In this lesson, students will learn about climate feedback loops.
The lesson explains the role of carbon dioxide in feedback loops, the impact of warmer global temperatures on permafrost and methane clathrate hydrates, water feedbacks, and how increased temperatures have caused mountain pine beetles to thrive, leading to increased forest fires.
The lesson includes a pop-up glossary to assist students in accessing definitions.
Graphs and real-world illustrations are used to help students better understand the concept of a feedback loop.
The lesson also includes math connections and provides students with opportunities to practice using graphs.
Students would benefit from working through or referencing the previous lessons from this source.
Students should be familiar with graphing and navigating simulations.
Some of the data is not current. Examples include the following:
The Carbon Cycle learning tool uses data from 2007 and 2008.
Page 5/8 in Key Idea 4: Water Feedbacks features a graph with data that extends to the year 2010.
This is part 7 of 9 in Explaining Climate Change, a series of lessons from The King's Centre for Visualization in Science.
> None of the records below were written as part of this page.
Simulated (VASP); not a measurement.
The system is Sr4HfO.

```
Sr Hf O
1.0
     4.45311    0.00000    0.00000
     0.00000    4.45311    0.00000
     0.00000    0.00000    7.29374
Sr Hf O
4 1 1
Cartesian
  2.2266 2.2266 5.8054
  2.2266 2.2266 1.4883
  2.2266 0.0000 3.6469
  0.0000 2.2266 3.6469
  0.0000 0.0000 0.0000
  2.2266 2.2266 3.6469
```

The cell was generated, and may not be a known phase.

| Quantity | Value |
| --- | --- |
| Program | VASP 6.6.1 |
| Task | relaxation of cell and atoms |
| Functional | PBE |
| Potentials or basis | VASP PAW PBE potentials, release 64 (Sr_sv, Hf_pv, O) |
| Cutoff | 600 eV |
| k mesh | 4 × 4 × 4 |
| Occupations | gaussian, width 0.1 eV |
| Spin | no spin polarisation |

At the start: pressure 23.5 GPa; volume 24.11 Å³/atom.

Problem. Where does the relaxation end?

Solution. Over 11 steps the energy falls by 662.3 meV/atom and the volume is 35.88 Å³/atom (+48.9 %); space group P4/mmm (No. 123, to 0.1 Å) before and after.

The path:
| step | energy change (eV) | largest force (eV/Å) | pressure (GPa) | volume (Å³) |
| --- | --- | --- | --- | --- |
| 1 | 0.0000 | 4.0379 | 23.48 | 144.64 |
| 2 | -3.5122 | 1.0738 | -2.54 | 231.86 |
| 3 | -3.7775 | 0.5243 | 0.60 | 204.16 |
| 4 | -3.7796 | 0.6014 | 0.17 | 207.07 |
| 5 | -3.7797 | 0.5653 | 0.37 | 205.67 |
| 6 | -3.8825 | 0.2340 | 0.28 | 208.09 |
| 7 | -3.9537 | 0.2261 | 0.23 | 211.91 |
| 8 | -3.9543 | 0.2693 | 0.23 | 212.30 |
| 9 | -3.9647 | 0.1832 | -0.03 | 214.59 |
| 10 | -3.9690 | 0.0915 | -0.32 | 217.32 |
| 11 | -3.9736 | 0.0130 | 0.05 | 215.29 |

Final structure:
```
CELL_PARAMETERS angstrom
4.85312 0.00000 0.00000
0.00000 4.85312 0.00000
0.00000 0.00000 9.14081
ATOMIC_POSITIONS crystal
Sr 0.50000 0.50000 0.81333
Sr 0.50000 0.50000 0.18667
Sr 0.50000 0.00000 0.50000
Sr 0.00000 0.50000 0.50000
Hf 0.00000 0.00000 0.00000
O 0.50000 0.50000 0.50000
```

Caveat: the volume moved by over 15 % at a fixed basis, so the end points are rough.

This lesson is divided into five sections. Students could complete these on separate days or at their own pace.
Students could complete the lesson in small groups or pairs.
Teachers can use the Your Turn questions for class discussions to ensure that students understand the major concepts.
This lesson can be used in conjunction with these videos on climate feedback loops.
This resource is recommended. It provides compelling insight into how Earth's climate system works, incoming and outgoing energy, feedback loops, and interactions in open and closed systems.
ESS2: Earth's Systems
HS.ESS2.2 Analyze geoscience data to make the claim that one change to Earth’s surface can create feedbacks that cause changes to other Earth systems.
HS.ESS2.4 Use a model to describe how variations in the flow of energy into and out of Earth’s systems result in changes in climate.
ESS3: Earth and Human Activity
HS.ESS3.6 Use a computational representation to illustrate the relationships among Earth systems and how those relationships are being modified due to human activity (i.e., climate change).
LS2: Ecosystems: Interactions, Energy, and Dynamics
HS.LS2.6 Evaluate claims, evidence, and reasoning that the complex interactions in ecosystems maintain relatively consistent numbers and types of organisms in stable conditions, but changing conditions may result in a new ecosystem.